Judge sentences woman who used church friendships to defraud; investor cautions

SALT LAKE CITY — The Mortgage and Financial Fraud Unit of the Utah Attorney General’s Office announced the sentencing of Lori Ann Anderson, 54, of Logan, Utah, to consecutive terms of imprisonment by Judge Thomas Willmore of the 1st District Court in Logan.

Anderson spent time in prison in 1992 for defrauding insurance-policy holders of $140,000. She had previously pleaded guilty to two counts of securities fraud and one count of pattern of unlawful activity — all second degree felonies — on Jan. 23, 2016.

Anderson’s recent sentencing is the culmination of a joint investigation with the FBI, the Utah Division of Securities of the Utah Department of Commerce and prosecution by the Utah Attorney General’s Office. The investigation discovered that 46 people had lost over $1.7 million as a result of Anderson’s actions.

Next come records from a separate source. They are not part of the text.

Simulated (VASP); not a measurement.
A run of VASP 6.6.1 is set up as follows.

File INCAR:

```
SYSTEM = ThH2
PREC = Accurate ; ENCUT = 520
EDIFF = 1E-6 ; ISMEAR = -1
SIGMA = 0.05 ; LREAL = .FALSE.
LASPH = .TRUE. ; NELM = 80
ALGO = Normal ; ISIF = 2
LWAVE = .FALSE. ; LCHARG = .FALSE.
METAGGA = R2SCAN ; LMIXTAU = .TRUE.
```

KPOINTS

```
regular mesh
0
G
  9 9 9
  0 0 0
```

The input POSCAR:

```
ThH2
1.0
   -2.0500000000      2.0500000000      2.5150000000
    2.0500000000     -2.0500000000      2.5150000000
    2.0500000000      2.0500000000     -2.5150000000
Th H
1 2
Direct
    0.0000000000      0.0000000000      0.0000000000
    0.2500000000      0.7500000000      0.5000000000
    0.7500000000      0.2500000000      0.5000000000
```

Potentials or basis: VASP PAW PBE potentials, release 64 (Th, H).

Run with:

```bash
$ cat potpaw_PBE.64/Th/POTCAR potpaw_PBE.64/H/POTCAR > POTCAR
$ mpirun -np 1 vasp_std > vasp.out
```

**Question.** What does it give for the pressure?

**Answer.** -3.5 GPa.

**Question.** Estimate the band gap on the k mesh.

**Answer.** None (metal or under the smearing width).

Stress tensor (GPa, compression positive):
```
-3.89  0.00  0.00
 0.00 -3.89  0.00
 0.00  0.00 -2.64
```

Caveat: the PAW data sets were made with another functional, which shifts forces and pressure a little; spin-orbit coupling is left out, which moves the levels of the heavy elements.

Anderson had formed a trading club named S.M.T.S. that allowed her to pool the money of friends who invested with her for day trading in Apple stock. Anderson represented to her investors that she made returns of around 10 percent a year and never had a losing day trading.

The joint investigation discovered that Anderson had actually lost $300,000 trading between 2013 and 2015. Despite these losses, Anderson continued to mislead investors, sending them false account statements that purported to show gains.

A search warrant for Anderson’s home was obtained in July 2015. During the search, Anderson admitted to lying to investors, telling them she was making money when she was in fact losing. She also admitted to showing investors false earnings on a program she had purchased for her computer.

By the time of the search warrant, Anderson claimed she only had approximately $40,000 of the original $1.7 million in investor funds remaining.

“Tragically, this case demonstrates how easy it is for any of us to fall victim to fraudsters with promises of high returns,” Utah Attorney General Sean Reyes said. “Before investing, even with family and friends, I urge Utahns to check the White Collar Crime Offender Registry, to call the Securities and Exchange Commission, or the Utah Department of Commerce. We are grateful for the close partnership we enjoy with the FBI and the Utah Division of Securities that has helped us to bring Anderson, and others, to justice.”

FBI Salt Lake City Special Agent in Charge Eric Barnhart said the FBI and its law enforcement partners are committed to investigating those who “intentionally mislead and take advantage of people’s trust for financial gain.”

“Anderson’s crime is especially egregious as she has been previously convicted of fraud and she continued to prey on neighbors and friends,” Barnhart said. “Today’s sentencing means she will be held accountable for her actions. The FBI encourages the public to do their due diligence before investing their hard-earned money and to report any suspected fraud.”

Keith Woodwell, Director of the Utah Division of Securities, also expressed gratitude for the partnership with the FBI and the Utah Attorney General’s Office in bringing criminals to justice.

“Lori Anderson’s case is a grim repeat performance – deluding unsuspecting victims into handing over their trust and money in a church environment,” Woodwell said. “Affinity fraud continues to be the most damaging white collar crime where fraudsters not only steal the nest eggs of Utah victims but destroy their trusting nature as well.”

Anderson’s sentencing is the culmination of a joint investigation with the FBI, the Utah Division of Securities of the Utah Department of Commerce and prosecution by the Utah Attorney General’s Office. The investigation discovered that 46 people had lost over $1.7 million as a result of Anderson’s actions.

More than ten victims — some in tears — addressed the court at the sentencing hearing, expressing betrayal at Anderson’s deceit. Anderson will serve a total of 2-30 years in prison, depending on the recommendations of the Board of Pardon and Paroles.